Citi has revised its calculation of the cost to the mining community of the Resource Rental Tax and the table is below. There are a few offsets that their original calculations left out, so they’ve run a 10 year model after consultation with the tax department.
The summary statistics that you need to know from this and the rest of their document is:
- Under the royalty system the mine would have paid $32.50 per $100 invested over the life of the mine, and under the new system $77 – a 137% uplift
- Taking offsets into account total tax paid under the new will be $119.70 per $100 invested versus $87 under the old system, a 37% increase.
- The NPV of the project becomes $8 rather than the $24 it would have been under the existing regime.
It still puts Australia at the top of the cost curve and provides a return that is insufficient to justify further development.
The Treasurer has put out a note today that according to Twits on Twitter “nail[s] most of this week’s ‘arguments’ as pure drivel”. It’s a good attempt at spin, but it’s not solid analysis.
There’s an attempt to justify 6% as the threshold for the definition of a super profit because the system allows offsets against loss making mines, thus the Commonwealth is said to be “sharing the risk”, therefore the risk free premium is justified. But that’s the way income tax normally works and I’ve never heard anyone suggest that the government is sharing the risk with you when they take income tax from you. Sharing the risk means that you might actually lose something you have, not something you might have.
The document also reveals that any mine earning more than about 11% return will be worse off.
There’s a legion of questions the document doesn’t answer.
For example:
- How does making Australia the highest-cost producer from a tax point of view help new mining prospects?
- If you’re concerned about profits going overseas to multi-nationals, why didn’t you just implement a withholding tax?
- How does it make sense to fund on-going costs via income leveraged to volatile commodity prices? What are you going to do when the price comes down?
- What are your price assumptions for commodities going forward?
- Why didn’t you grandfather the change from existing mines?
- How is increasing political risk going to lead to higher investment in Australia?
Feel free to add your own questions below.
Note: the table above is taken from a report by Citi dated 5th May, 2010
Thanks for that Graham. A damming review I think. Spin will not crush the opposition to this cash grab. We need a REAL sell job with REAL figures that address the reasons that mining companies would maintain their interests in Australia over the lower taxing countries with this tax.
Comment by Frank Holland — May 9, 2010 @ 9:26 pm
Some commentators writing about Rudd’s 40% Resource Rent Tax, are saying that he is the greatest social reformer since Whitlam.
Gough’s social reform taught people that they did not have to pay for their education and health services. It has taken the Labor Party 35 years to produce a worse Prime Minister than he was.
Ken Henry is a trained interventionist. State interventionism in all forms destroys the impartial co-ordinating ability of the market and turns what may have been profitable investments into malinvestments.

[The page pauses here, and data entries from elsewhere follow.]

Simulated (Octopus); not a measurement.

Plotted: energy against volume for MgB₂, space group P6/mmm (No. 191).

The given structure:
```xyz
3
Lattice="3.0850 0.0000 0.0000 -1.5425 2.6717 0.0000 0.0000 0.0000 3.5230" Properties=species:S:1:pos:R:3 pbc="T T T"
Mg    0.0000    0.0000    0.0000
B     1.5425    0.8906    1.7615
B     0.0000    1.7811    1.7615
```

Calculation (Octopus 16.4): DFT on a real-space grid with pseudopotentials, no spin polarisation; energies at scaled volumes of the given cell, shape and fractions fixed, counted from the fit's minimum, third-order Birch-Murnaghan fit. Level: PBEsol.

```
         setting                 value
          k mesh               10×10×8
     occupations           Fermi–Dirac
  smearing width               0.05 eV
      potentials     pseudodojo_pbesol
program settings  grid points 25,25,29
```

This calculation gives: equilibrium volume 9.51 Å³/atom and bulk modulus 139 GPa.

Xtrata has made $44 billion in Australian revenue since 2002. Of that, $27bn was paid to employees, to suppliers, the stake holders in communities and towns and to the states and commonwealth tax offices.
The remaining $17bn, and another $1bn outside the country, has been invested in Australia to develop or acquire new mines and infrastructure. That is a fair share for Australians.
There is no such thing as a windfall profit. Huge profits indicate that a producer is serving its customers well. Profits have a social function:
* Profits induce competitive producers to enter production.
* Profits generate new capital.
* New capital generates exploration activity.
* Exploration activity generates new discoveries.
* New discoveries generate production and jobs for the entire spectrum of society’s workers.
The Rudd government’s RRT is a capital destroying exercise and as such becomes a production and job destroying activity.
It also leaves countless millions of tonnes of otherwise profitable ore in the ground. Low grade producers are wiped out completely.
Comment by Ronald Kitching — May 10, 2010 @ 5:11 am
Give us all a break! I know neo-liberal fundamentalists have had a hard time lately given that we saw what their greed did to give us the Global Financial Crisis, but this current effort to defend the indefensible gred of the companies involved in mining Australian resources is just too big a stretch.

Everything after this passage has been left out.